Events Guide/Text Sprints
From Open Knowledge Foundation
An overview of how to run a text sprint -- a sprint to produce some piece of text such as a guide, a manual or a book. The OKFN has been involved in several such efforts, for example the Open Data Manual and the Data Driven Journalism Handbook.
Most text sprints involve 3 phases:
- Planning
- Text authoring -- usually during the sprint itself
- Text consolidation -- collating, proofing and formatting the material produced, usually so that it can be provided in consolidated form online or in PDF
Contents |
Planning
- Clear statement of what is supposed to be produced
- Dividing up and allocating areas to work on
- It is usually more productive if different people focus on different areas of the text
- Deciding on the platform for sprint text authoring (NB: this does not have to be same as the platform you use for doing the finishing product)
- Deciding on a time, and if relevant, the place
Text Authoring during Sprint
The big recommendations here are:
- Allow authors to use whatever system they want (though require that export is available to some standard format such as plain text, .doc, .ods ...)
This is crucial: during the sprint phase you want people to write as much as they can unencumbered by having to learn new technologies or processes.
If someone wants to use Word, let them, if they want use vim or emacs, let them, if they want to use new fangled technology X let them. The only requirement is, as stated above, that they can then export the material produced in some standard format.

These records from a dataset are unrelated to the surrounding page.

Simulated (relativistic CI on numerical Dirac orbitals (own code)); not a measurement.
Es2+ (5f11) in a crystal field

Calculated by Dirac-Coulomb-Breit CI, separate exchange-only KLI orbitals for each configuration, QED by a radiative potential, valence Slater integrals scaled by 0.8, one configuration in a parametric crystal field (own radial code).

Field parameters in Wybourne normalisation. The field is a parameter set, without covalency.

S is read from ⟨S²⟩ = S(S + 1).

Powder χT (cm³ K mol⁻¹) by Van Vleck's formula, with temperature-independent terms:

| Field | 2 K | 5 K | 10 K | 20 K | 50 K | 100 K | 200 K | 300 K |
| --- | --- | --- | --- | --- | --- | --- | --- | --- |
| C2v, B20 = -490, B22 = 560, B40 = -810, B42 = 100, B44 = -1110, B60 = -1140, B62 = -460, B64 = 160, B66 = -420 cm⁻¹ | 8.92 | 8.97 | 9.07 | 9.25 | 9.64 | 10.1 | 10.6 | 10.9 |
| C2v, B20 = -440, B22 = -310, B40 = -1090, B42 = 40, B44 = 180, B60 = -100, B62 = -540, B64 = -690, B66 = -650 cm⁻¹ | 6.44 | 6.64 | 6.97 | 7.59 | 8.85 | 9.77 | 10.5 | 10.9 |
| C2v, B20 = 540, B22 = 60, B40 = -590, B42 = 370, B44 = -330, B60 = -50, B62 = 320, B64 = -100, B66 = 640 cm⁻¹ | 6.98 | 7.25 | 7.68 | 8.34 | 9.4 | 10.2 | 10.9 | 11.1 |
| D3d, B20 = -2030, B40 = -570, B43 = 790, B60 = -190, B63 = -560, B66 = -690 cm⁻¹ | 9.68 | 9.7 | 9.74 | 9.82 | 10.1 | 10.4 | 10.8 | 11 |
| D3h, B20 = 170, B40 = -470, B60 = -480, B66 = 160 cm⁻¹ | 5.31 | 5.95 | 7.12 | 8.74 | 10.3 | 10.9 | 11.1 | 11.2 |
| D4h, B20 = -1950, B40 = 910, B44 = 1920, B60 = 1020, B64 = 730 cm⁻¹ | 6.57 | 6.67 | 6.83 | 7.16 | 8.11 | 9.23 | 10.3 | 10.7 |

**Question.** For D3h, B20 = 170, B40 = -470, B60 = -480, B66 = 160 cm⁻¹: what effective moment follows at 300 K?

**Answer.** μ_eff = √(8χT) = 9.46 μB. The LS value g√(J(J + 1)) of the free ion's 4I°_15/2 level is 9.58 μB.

The second point (though it can be over-ridden by the first) is:
- Use a platform that allows for real-time collaborative authoring
- For example, etherpads, google docs, etc
If a recommendation is wanted for a particular technology we suggest using google docs because a) it has good standard word processing features b) good collaborative editing capabilities c) exports and imports from major common formats.
Text Authoring Post Sprint
If successful text authoring will likely go on post-sprint (or in subsequent sprints). In this case there will be a distinction between developing new material and extending or correcting existing material. New material can be developed as in the standard sprint setup but work on existing material will need to take account of the system used for "text consolidation" (see next section).
Text Consolidation
At the text consolidation phase priorities are very different from the sprint phase. While your requirements may vary the following are common:
- Revisioning -- revisioning simplifies ongoing addition of content as well as more complex operations like translation
- Easy to produce html and to deploy online -- you will want the result to be online as a url of your choice
- Styling / theming capabilities -- you want the final result to look good
- Exportable to other formats -- especially PDF for printing or offline use
- Translation support -- either directly or via integration with third party tools
There are a various technology options here that could be suitable. Most of these are reviewed (albeit against somewhat different criteria) in Open_Data_Manual/Technology_Options. Here, we document our recommended method based on our experience here (we have personally tried out several other options and we've found this the best so far).
Recommended Solution
Technology
This solution combines a variety of best-of-breed tools into a coherent workflow.
- Sphinx - document preparation and generation system
- Source documents are plain text using Restructured Text formatting. This makes them very easy to manage, for example in version control systems (see below), and there are also a vast number of tools for working with them.
- Variety of output formats - including HTML and PDF
- Good support for theming
- Support for structural features found in longer material such as cross-references, table of contents, indices
- Built in (basic) search
- Integrated support for translation (aka i18n)
- Version control tool such as Mercurial or Git (plus online hosting). Our current preference is Git plus Github.
- This allows for us to store the source texts along with instructions in a versioned manner
- ReadTheDocs (or Amazon S3) -- for simple deployment and hosting of the resulting material online
- ReadTheDocs provides a simple way to have your Sphinx project automatically generate HTML and posted online. It has integrated hooks with both Github and Bitbucket so that documentation can be automatically regenerated on every change.
Comments: Sphinx is a move away from a what-you-see-is-what-you-get system as in a standard word processor. This brings some costs but it is noteworthy that almost all systems for preparing longer material like books or manuals, especially if nice formatting is requried, are of this form (ie. are no longer WYSIWYG).
To see an example of how this is setup see the Open Data Manual repository on github: https://github.com/okfn/opendatamanual
Workflow
See Open Data Manual. Main roles are:
- Open Data Manual#Editor
- Open Data Manual#Build_Manager -- note this role will not be relevant if you use ReadTheDocs as it will be done for you
Translation
See Open Data Manual for approach.
TODO: provide a template project on github you can clone.